2015 Budget in brief08 Jul 2015
Following today’s budget, we have prepared a review of the key points as broken down into the main areas that we believe may affect our clients.
• Corporation tax to be cut to 19% in 2017, followed by a cut to 18% in 2020.
• Permanent ‘non-dom’ statuses are to be abolished. From April 2017, anyone who has lived in the UK for 15 of the past 20 years will pay the same level of tax as any other UK citizen.
• HMRC will be focusing further on clamping down on tax avoidance and tax evasion, with a budget increase of £750m.
• The bank levy rate is to be gradually reduced over the next six years and a new 8% surcharge on bank profits will be introduced from January 2016.
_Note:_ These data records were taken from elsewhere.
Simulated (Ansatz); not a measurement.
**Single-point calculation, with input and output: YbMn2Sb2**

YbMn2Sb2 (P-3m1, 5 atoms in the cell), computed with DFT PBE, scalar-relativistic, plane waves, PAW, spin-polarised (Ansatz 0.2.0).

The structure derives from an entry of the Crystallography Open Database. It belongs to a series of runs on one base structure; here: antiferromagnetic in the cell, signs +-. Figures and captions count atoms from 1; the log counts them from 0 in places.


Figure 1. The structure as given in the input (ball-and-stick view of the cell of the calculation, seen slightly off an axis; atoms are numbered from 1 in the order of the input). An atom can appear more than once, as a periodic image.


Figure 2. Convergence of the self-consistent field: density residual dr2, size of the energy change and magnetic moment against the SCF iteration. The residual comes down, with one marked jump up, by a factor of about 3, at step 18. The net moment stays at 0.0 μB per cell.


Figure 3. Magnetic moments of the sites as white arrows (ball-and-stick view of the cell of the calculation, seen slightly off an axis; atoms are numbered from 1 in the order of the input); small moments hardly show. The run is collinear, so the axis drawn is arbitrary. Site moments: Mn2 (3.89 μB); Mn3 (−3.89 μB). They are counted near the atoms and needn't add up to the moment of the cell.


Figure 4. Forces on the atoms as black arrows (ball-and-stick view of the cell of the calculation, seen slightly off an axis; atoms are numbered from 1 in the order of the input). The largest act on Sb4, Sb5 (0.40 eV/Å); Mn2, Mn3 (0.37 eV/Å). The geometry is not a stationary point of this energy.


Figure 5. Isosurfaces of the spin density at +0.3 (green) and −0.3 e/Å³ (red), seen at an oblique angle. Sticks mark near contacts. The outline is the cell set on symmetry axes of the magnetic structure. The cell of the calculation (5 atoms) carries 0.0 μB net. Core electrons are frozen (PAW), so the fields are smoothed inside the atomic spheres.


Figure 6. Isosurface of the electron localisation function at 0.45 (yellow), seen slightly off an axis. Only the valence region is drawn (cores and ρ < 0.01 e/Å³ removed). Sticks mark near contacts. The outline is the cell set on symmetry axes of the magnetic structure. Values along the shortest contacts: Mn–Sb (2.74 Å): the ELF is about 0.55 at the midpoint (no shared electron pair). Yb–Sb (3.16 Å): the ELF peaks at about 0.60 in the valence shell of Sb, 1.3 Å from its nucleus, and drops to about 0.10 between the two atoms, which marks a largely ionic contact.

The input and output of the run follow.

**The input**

• The Chancellor announced a cap on charges imposed by claims management companies.
• There will be an increase in insurance premium tax to 9.5% from November 2015.
• A consultation will take place on changing Sunday trading laws
• A new apprenticeship levy is to be introduced for large employers
• A new national living wage is to be introduced. It will apply to over-25s and will start next year at £7.20, rising to £9.00 by 2020. Small firms’ national insurance contributions will fall, with a £3,000 employment allowance, so that small firms can hire four staff on the national living wage and pay no national insurance.
• The annual investment allowance, which was a temporary tax break for firms, will be set at £200,000 permanently from January 2016.
• Inheritance tax (IHT) threshold will be increased to £1m from 2017 (combined allowance for a husband and wife). Currently, each individual has a personal IHT allowance of £325,000, or a combined allowance of £650,000 between spouses. IHT of 40% applies to the value of estates above this amount. The Conservatives’ new plan is to create an extra tax-free band worth £175,000, or £350,000 between spouses, which would apply to main residences.
• Tax-free personal allowance to be raised to £11,000 next year. After that the personal allowance will rise in line with inflation.
• Higher rate threshold to rise to £43,000 next year.
• Mortgage interest relief for buy-to-let homebuyers, is to be restricted to basic rate of income tax.
• Annual tax relief on pension contributions is to be limited to £10,000 a year.
Tax and Duties
• There will be no rise in fuel duty.
• Major reform to vehicle excise duties to pay for a new road-building and maintenance fund in England.
• The annual household benefit cap will be reduced throughout Britain.
The State of the Economy
• Osborne has vowed to create a “Northern Powerhouse” by devolving powers from Westminster and investing in transport and other infrastructure projects in the North of England.
• Economy grew by 3% in 2014.
• The Chancellor predicts a 2.4% growth forecast in 2015.
• A predicted one million extra jobs to be created by 2020.